Greece’s image in terms of corruption is at long last beginning to improve.
The country has now moved up one spot on Transparency International’s Corruption Perceptions Index (CPI) for 2020, which ranks countries by their corruption levels as perceived by experts in the international community.
Therefore, the list does not measure actual levels of corruption, but rather how others view the country in terms of the menace.
With a score of 50 out of 100, with zero indicating rampant corruption and 100 radical transparency, Greece now ranks 59th on the list of 180 countries.
Notably, This is the highest rank the country has every received on the comprehensive list.
In 2019, the country received a score of 48, and sat at the 60th position.
Greece’s score on the CPI has improved greatly in recent years, as the country’s tally has moved up 14 points since 2012.
Transparency International owes this vast improvement to a series of anti-corruption reforms put in place in the country after 2012, in the wake of the disastrous financial crisis.
New Zealand and Denmark at top, Somalia and South Sudan at bottom of corruption list
Shockingly, more than two-thirds of the 180 countries included in the CPI have a score under 50, with an average corruption score of just 43.

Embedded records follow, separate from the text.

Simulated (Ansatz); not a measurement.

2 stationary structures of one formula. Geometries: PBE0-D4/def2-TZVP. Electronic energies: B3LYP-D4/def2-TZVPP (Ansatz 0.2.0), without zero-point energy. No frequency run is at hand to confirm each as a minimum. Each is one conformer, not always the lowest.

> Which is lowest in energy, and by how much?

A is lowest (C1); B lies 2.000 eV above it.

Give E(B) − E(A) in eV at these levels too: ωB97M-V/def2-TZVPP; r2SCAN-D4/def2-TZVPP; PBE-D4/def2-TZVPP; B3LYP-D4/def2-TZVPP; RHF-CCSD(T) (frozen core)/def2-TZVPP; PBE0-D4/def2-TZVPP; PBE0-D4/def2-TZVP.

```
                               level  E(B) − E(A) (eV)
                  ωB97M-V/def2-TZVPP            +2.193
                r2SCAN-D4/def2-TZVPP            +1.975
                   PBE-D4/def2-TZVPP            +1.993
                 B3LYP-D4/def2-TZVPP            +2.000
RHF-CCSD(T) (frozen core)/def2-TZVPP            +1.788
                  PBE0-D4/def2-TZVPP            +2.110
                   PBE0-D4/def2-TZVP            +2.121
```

New Zealand and Denmark consistently rank at the very top of the list, as both countries are tied for 88 points. Sitting at the 25th place on the index, the US was awarded 67 points.
War-torn Syria, Somalia, and South Sudan have the lowest scores on the CPI, with Syria receiving just 14 points, and Somalia and South Sudan racking up a measly 12.
According to the CPI, the lowest-scoring countries in the European Union are Romania, Bulgaria, and Hungary, who all share 44 points out of 100.